In another scenario, you ask for a washing machine that will complete a program in one hour or less. You get it home and find that it will not do this as you specified, again you can say that the washing machine was not fit for purpose as it does not meet the requirements that you detailed.

The important thing here though is to act as quickly as possible if this is the case. The faster you act, the better your case is.

  Media And Fit For Purpose

Over the years we've seen a lot of bad and misleading advice around the whole fit for purpose thing and it saddens us greatly.

We've seen TV shows, heard radio stuff and seen things in print from real media sources and heaps of internet forums that are just plain wrong. Then you have politicians and more declaring that this, that and the next thing is "not fit for purpose", it somtimes feels nothing was ever fit for purpose. The point being, it is an overused expression (worn out and no longer fit for purpose maybe) that is often used incorrectly.

The problem that gives is that it leads people into thinking that they have rights that they do not, which often leads to an argument or debate with the retailer and/or manufacturer.

People sometimes seem to get the impression that all companies are out to "rip them off" and that the UK is full of "rogue traders". This simply is not true, they are the minority and most companies in business are reputable and honourable. They might not be perfect, granted, but they don't flaunt the law or their responsibilities or, very few will and still be able to continue to trade.

When you're trying to get some sort of resolution from a retailer or manufacturer, being aggressive with them and making demands based on rights that do not exist is not normally a good idea in our opinion.

It puts the company on alert that you are thinking on going legal or, are likely to at some point which will cost them time or money. So, many will brace themselves at that point and this can cause issues with service or finding a reasonable solution to any problem.

It's better to be nice as most companies are reasonable and do try to do the best that they can for their customers. You may not get what you think you should or, what you heard about on the TV but you are more likely to get a sensible and amicable solution.

Keep in mind though that most appliances are well under £1000 (less than £500 for your average washing machine) and that only a very small proportion of that is actual profit. Manufacturers and retailers do not have huge amounts of cash to throw about to solve problems, especially when products are years old.

  Internet Sales And Fit For Purpose

Used correctly the fit for purpose requirement a good thing as it helps protect people from bad traders and, traders that give out bad advice.

Where it falls down a bit is on the internet because often people do not ask for advice before clicking the "Buy Now" button and where that happens, the responsibility of ensuring that the goods were fit for the buyers specific purpose lies with the buyer, not the retailer or manufacturer.

Likewise, if you walk into a large electrical retailer and just buy the cheapest machine that you see, the one on sale or suchlike and do not explain what you want to do with it and expect from the machine, it really is on you if it doesn't do as you want.
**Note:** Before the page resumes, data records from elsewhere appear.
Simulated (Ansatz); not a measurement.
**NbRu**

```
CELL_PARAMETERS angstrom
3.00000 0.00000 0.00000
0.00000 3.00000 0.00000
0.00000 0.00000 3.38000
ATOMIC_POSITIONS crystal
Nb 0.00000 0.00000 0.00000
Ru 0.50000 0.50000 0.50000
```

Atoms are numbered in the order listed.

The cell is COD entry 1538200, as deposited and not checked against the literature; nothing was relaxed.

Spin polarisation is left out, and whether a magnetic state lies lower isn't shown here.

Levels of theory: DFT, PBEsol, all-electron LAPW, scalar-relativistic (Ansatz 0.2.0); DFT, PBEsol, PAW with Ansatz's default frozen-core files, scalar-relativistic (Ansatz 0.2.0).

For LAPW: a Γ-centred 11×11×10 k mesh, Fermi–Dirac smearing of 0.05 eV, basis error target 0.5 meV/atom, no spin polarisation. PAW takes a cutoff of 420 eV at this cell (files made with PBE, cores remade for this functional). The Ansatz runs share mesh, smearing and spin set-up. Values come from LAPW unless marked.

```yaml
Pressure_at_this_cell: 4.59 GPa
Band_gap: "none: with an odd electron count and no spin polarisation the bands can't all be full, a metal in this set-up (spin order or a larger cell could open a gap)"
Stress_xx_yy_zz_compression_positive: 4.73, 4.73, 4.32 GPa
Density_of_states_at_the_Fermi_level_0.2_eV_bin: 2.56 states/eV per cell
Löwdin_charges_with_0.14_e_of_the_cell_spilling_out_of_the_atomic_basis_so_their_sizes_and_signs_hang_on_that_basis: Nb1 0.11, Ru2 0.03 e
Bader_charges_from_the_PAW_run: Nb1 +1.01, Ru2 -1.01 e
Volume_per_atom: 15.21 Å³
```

You also get additional protection from the Distance Selling Regulations (DSR) which, whilst a conversation in its own right, means that you have the ability to return items in seven days if you are not satisfied with them. 

Great but, the cost of returning them is down to the customer and, when we're talking about a large kitchen appliance, the cost to return an item can be anything from about £30 up to well over £100.

Our advice is to seek advice on what you are buying to allow you to get a machine that you need and does what you want before you buy.

That will also allow you to weed out the retailers that do not have a clue about the products meaning that you do not buy from a bad retailer or some shopping links store that is unlikely to want to know if things go wrong. 

We see this more and more as people buy online from online stores that simply pass the buck as it were to the manufacturers telling people that they, as the retailer are not responsible. This is completely untrue as your contract is with the retailer, not the manufacturer and the retailer does have responsibilities under the SoGA and other legislation. Don't be fobbed off by this.

It is the retailers responsibility to ensure that the goods that you buy are fit for the purpose that you tell them that you want it for.

But, if you did not seek advice and just bought off your own back, the fit for purpose argument is not likely to apply as you haven't told anyone what you wanted. You just clicked "Buy Now" and didn't seek advice.

  Spare Parts Online

The same applies with spare parts in some measure in respect to being fit for purpose.

Should you buy a spare part without asking if it fits the model that you have then clearly, it is not fit for purpose but, if you didn't ask if it was suitable then it's really down to you.

There has been a bit of debate about this in that many spares suppliers from different industries feel that the onus is on the customer to ensure that they are ordering the correct spare part and that it is fit for purpose. The reasoning being that trade practice in any spares department is to ask for the make, model and any other relevant information before suppling the replacement part.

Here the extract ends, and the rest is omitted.